Friday 30 September 2016

James Massie builder of the Alma Block

On the morning of December 15, 1867, we may imagine the scene as James Massie looked over the charred remains of the Alma Block on Upper Wyndham Street. The blaze began as a dropped match ignited the oil-soaked floor of Mulholland's hardware store. Flames spread quickly to Massie's grocery, crockery, and liquor stores in the same building. The fire destroyed a total of $150,000 worth of stock and structure (Promoli 1988, p. 9). Like William Dyson when the Suffolk House Hotel had burned down, Massie faced the question: Should he rebuild?

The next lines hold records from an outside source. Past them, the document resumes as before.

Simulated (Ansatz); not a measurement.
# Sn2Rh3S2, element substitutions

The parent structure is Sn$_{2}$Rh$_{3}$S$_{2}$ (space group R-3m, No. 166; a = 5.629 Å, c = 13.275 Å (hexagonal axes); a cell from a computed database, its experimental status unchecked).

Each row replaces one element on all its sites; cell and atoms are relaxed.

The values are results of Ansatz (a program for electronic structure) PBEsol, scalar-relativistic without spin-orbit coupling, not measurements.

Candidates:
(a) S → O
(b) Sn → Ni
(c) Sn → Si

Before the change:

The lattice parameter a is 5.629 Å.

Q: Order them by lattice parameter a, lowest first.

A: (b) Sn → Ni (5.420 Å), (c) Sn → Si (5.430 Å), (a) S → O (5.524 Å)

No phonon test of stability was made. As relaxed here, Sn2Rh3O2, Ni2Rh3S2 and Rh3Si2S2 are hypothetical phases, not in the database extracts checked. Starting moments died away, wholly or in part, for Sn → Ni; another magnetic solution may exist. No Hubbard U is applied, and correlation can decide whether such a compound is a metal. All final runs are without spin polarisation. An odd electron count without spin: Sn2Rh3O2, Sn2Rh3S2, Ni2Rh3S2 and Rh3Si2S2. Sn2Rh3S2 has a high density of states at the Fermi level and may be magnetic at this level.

The answer was "yes." Massie had become a successful and prominent businessman in the Royal City, much interested and involved in its continuing development. Rather than move shop, or even leave town, Massie decided right away to replace the old building with a smart new one in the latest style. Architect James Smith, Toronto, was hired to design the structure, local contractors Kennedy & Pike were hired to do the masonry, Mr. James Barclay the carpentry, and Messrs Hamilton & Sons, Toronto, the iron work (Mercury, 8 Apr 1868).

The result, Gordon Couling notes (Couling 1996, p. 19), is "one of the most attractive examples of commercial architecture in Ontario from the 1860 decade." It is late Italianate in style, with masonry cut from local limestone. It is distinguished by a dentilated cornice featuring an elaborate parapet, carved stone window heads (still remaining on the second and third floors), tooled sill courses, and rusticated pilasters. The front windows on the ground floor were an impressive twelve feet high and glazed with thick pane glass.

That Massie was proud of his new establishment is confirmed by a professional drawing that he had made of it by the Ralph Smith Co. of Toronto. This picture is found at the top of an invoice issued by Massie, Paterson & Co. on 6 Dec. 1875.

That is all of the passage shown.